Magnetic work in equation ($1$) is correct. It can be derived from analyzing the work required to vary the magnetic $B$ field. To be precise, because, in general, the fields are not uniform, it should be written as an integral over the volume (see, for instance, Landau & Lifshitz Electrodynamics of continuous media ):
$$
dF = -S dT+\int dV {\bf H}\cdot \delta {\bf B}.\tag{1}
$$
Thus, in general, $F$ is a function of the temperature $T$ and a functional of the magnetic field ${\bf B}({\bf r})$. The field ${\bf H}({\bf r})$ should be related to ${\bf B}$, in general, by a non-linear functional relation:
$$
{\bf H}({\bf r})= \tilde {\bf H}({\bf r},[{\bf B}],T).\tag{2}
$$
Equation $(2)$ depends on the materials' presence, geometry, and characteristics in the region where fields are present. It allows us to close the Maxwell equations for the magnetic fields. Notice that in general, even if the fields in the absence of material, ${\bf B_0}$ and ${\bf H_0}$ are uniform and aligned (${\bf B_0}=\mu_0 {\bf H_0}$), the fields in the presence of a material sample (${\bf B}$ and ${\bf H}$) are point dependent and not proportional.
If we want to introduce the magnetization density ${\bf M}({\bf r})$, defined via
$$
{\bf B}= \mu_0\left( {\bf H}+{\bf M} \right),
$$
we can do it, but the correct expression for the work is
$$
\mu_0 \int dV {\bf H}\cdot \delta {\bf H} + \mu_0 \int dV {\bf H}\cdot \delta {\bf M}. \tag{3}
$$
This last equation differs from the expression of OP's equation ($3$) for the presence of the first integral. Such a term is not the work for creating the field in the absence of the material because, as noted above, the ${\bf H}$ field does depend on the presence of the sample. Therefore, it cannot be ignored when we need the thermodynamic work.

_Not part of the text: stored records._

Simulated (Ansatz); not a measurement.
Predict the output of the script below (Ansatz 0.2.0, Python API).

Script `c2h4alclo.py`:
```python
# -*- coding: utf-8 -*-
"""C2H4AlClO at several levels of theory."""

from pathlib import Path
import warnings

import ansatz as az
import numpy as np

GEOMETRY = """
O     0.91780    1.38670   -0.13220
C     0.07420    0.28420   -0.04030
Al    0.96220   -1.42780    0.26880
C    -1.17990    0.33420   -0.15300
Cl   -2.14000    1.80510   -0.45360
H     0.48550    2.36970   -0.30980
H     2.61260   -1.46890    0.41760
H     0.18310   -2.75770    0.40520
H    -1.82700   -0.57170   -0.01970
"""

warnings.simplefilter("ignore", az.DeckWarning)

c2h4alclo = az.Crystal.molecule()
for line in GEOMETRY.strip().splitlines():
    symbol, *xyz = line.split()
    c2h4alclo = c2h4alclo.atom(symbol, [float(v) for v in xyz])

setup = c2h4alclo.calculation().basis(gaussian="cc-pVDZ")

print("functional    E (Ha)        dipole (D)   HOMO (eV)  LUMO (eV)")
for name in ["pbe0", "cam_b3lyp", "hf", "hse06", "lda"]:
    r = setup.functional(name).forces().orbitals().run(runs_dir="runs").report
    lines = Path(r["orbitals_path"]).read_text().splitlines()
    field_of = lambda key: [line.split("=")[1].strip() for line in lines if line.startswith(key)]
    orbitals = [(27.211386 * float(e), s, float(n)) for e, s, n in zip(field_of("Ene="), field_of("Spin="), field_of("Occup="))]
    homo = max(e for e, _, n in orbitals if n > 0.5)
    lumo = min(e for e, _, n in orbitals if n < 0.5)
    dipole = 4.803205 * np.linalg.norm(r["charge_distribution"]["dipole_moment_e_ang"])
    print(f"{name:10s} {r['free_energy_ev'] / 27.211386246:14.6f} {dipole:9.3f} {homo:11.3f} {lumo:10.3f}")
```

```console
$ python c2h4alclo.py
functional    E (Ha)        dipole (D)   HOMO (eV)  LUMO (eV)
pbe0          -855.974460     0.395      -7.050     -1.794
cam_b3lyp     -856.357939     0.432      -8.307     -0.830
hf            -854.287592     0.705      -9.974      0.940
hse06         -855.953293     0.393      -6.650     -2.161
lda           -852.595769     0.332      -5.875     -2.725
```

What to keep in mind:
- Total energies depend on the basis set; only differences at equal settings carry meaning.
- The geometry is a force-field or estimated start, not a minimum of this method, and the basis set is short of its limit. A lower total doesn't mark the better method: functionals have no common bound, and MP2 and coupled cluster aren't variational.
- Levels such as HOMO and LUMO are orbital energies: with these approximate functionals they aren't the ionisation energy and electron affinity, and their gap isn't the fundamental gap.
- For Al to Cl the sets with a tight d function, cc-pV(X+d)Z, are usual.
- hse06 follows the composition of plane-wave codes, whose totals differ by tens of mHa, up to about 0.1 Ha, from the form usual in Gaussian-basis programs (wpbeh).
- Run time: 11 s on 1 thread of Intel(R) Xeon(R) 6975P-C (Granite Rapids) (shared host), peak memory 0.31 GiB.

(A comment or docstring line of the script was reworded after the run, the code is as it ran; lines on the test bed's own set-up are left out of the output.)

A more convenient reformulation of eq. $(1)$, is by rewriting the term $\int dV {\bf H}\cdot \delta {\bf B}$ in terms of ${\bf M}$ and ${\bf H_0}$, the field in the absence of the sample.
It can be shown (see Stratton's textbook on Electromagnetism or the cited Landau & Lifshitz) that we get
$$
\mu_0 \int dV {\bf H_0}\cdot \delta {\bf H_0} + \mu_0 \int dV {\bf H_0}\cdot \delta {\bf M}. \tag{3'}
$$
The huge advantage of equation $(3')$ over equation ($3$) is that now the field ${\bf H_0}$ is entirely under our control, whatever sample we introduce in it. It can be chosen as uniform, and the first term in equation $(3')$ is the work to build the field without the sample. Therefore, most thermodynamic manipulations can ignore its contribution to free energy.
Summarizing, the differential of the free energy without the work to build the ${\bf H_0}$ field, $F'(T,[{\bf M}])$ can be written as
$$
dF' = -S dT+ \mu_0 \int dV {\bf H_0}\cdot \delta {\bf M}.\tag{4}
$$
and, by choosing a uniform field ${\bf H_0}$ and an ellipsoidal sample (in such a case the magnetization is uniform) aligned with the field, we can finally write
$$
dF' = -SdT + \mu_0 H_0 d\tilde M \tag{5}
$$
where $\tilde M$ is the total dipole moment of the sample.
Finally, if instead of $F'(T,\tilde M)$ we have better working with a function of the external field, we can introduce the Legendre transform of $F'$, a new function.
$
\tilde F(T,H_0) = F' - \mu_0 H_0 \tilde M
$ whose differential is
$$
d \tilde F = -S dT - \mu_0 \tilde M dH_0. \tag{6}
$$
Summarizing, OP's equations $(2)$ and $(3)$ do not follow directly, in general from equation $(1)$, because the contribution to the free energy from the term
$\frac{\mu_0}{2} \int dV H^2$ is sample-dependent.
There are only a few cases where equations $(5)$ and $(6)$ coincide with OP's equations $(2)$ and $(3)$: the cases where the demagnetizing field, i.e. the difference ${\bf H}-{\bf H_0}$ vanishes. Such cases require a special shape of the sample.